Note: this started out as “Morning Linkage” but quickly became an extended comment. I apologize for the poor proofing.
Four Americans, including US ambassador Christopher Stevens, were killed in the extremist Islamist attack on the American consulate in Libya, Hayes Brown has a good, quick, overview of the circumstances surrounding the attacks in Libya and Egypt. As he concludes:
Finally, the relationship between the United States and the Egyptian and Libyan governments will likely hinge on the response of their leadership. The Libyan government, including President Mohammed el-Megarif, has swiftly condemned the attack. Prime Minister Abdurrahim El-Kieb has said that Libya is “determined to take action against those who murdered Amb. Stevens & other innocent people.” President Morsy of Egypt has yet to issue a statement on the assault on the U.S. Embassy.

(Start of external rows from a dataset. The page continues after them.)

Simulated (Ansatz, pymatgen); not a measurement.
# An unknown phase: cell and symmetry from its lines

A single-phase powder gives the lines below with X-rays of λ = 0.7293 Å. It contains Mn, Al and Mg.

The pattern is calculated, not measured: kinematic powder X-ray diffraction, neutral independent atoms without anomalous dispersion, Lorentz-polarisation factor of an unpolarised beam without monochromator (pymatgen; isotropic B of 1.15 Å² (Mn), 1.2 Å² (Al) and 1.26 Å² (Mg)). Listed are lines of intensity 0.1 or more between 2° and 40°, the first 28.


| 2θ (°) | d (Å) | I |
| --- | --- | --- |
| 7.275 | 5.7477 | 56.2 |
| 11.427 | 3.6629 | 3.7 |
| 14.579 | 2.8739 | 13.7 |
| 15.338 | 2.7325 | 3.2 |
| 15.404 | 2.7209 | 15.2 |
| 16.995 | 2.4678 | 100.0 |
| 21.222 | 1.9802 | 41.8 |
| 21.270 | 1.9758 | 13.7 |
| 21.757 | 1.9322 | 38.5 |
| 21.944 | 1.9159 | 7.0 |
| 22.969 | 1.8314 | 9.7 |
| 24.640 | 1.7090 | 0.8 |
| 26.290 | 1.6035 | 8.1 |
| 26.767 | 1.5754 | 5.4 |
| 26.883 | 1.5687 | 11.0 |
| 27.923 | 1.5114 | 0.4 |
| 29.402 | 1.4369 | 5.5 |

James Joyner weighs in at The National Interest, where he criticizes the (since repudiated and, it seems, removed) statement by the US embassy in Cairo:
While the instincts to emphasize America’s tradition of religious inclusiveness and to try to head off violent reactions are laudatory, the statement is offensive on its own terms and simply outrageous in light of the assaults on American sovereign soil and the death of American diplomats that followed.
In point of fact, making a movie commenting on the sexual proclivities of someone who died some fourteen hundred years ago in no way constitutes “incitement” under any meaningful use of the term.
More importantly, the United States government has no business whatsoever condemning the exercise of free speech, the most fundamental of civil liberties, by a member of the citizenry that employs and finances it. While the First Amendment right to free speech is subject to certain time, place and manner restrictions, the fact that it might “hurt the religious feelings of Muslims” is decidedly not among them.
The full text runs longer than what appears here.